Wood is doing research for the Department of Fish and Game. Her goal is to get three or four hours in on the computer before the kids wake up. Soon though, she’s answering questions about their school assignments. Her husband is a commercial fisherman who is out on the water for weeks at a time. It’s just her, the job and the kids under one roof.
“I mean we have our moments,” Wood said. “There’s definitely some tantrums from both sides.”
Like the time when her 8-year-old was doing homework for a program called, “Handwriting without Tears.”
“And she was like, ‘Hand writing without tears, huh? Liars!” Wood recalls, laughing. “And she just melted down. I felt really bad but it was really funny at the same time.”
Jody Tow is another working-from-home parent. Her two kids are 10 and 12. She’s working remotely as Petersburg Borough’s Finance Director. Like Wood, her husband is also a fisherman so she’s used to single parenting but normally she’d get a break.
“Usually, you know, they go to school, I go to work in the morning,” Tow said. “Logan usually doesn’t get home until 6:00 at the earliest from swim team and Lexie 4:30 and they’re used to their schedules.”
That kind of day is out the window. Tow’s borough job is considered “essential” and so she and her staff stagger schedules in the office. Tow’s biggest challenge has been setting up new technology for everyone to work from home. She was already familiar with the conferencing program Zoom.

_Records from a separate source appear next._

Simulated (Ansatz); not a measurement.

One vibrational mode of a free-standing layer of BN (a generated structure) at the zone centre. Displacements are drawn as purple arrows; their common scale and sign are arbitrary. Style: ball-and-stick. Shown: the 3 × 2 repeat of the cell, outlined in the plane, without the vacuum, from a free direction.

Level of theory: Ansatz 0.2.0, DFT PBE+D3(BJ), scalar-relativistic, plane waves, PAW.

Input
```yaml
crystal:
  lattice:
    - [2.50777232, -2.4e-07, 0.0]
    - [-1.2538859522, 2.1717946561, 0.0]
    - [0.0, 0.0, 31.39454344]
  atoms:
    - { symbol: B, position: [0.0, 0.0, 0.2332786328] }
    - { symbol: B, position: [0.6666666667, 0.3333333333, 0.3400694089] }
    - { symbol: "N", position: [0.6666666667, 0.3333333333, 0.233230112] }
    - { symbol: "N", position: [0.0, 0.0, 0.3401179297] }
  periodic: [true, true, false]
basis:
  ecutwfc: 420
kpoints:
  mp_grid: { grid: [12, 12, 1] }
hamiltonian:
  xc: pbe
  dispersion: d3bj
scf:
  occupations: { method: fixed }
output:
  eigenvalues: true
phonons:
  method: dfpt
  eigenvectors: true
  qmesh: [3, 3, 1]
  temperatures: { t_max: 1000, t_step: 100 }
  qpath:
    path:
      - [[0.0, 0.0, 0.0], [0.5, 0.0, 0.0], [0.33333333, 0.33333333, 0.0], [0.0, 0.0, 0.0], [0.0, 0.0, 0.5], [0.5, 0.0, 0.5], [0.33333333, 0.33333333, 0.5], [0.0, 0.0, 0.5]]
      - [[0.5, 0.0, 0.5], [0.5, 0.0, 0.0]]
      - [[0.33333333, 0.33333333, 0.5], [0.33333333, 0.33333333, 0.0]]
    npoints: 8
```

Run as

“[But] the Kids have Ring Central and I have other meetings that use something else and other meetings that just use by phone that you have to call in and sometimes it doesn’t work with your cell phone so you have to use a different phone,” Tow said. “To figure all that out has been a chore in itself.”
Carissa Cotta is working from home as the librarian for Petersburg’s schools and she teaches online courses for the school district.
“I would like to say I have a beautiful office space that I have created,” Cotta said. “Right now, I’m trying to find a place wherever my three children are not. (laughs) It’s a uniquely challenging time.”
Cotta’s three children range in age from nine to 8th grade. When she first learned she’d be working from home she thought it’d be great.
“I was actually really looking forward to it because I was like, ‘Hey, it’s going to be awesome, [I’ll] be able to hang out with the kids and get my work done and work in my jammies if I need to’. It’s been more of a transition than I originally thought,” she said.
It was a bit of a rough start the first day of classes when Cotta was teaching and her three children were online for school. There was some confusion about the schedule and one of her kids missed a class. It’s getting easier, she says, though, she doesn’t find much time for herself.
“Yesterday, I realized I worked almost a 12-hour day,” Cotta said. “Actually, it was longer because I was doing an online class and so it was a much longer day then if we were actually in the building working.”
Tow says her day starts early and she goes until she drops around 9 p.m. And like Cotta, there’s very little time for self-care.
“You worry about your kids, you worry about your staff, you worry about the community, you just want everything to be perfect so you spend all your time on that,” Tow said. “You know, there’s not a lot of time leftover.”
Now, these parents say their bosses are understanding and do not want them working more than normal. It’s just taking the parents extra hours to figure out a daily routine that works for them. All the parents agree that struggling through the necessary technology now will pay off in the long run because they’ll have a new set of skills. And they’re also all grateful to even be getting a paycheck.
“I feel pretty lucky that one, I still have a job, and two, that I can do it from home,” said Wood.
Nobody knows how long this new working-from-home life will last. So, like many Alaskans, these parents are just trying to take it one day at a time.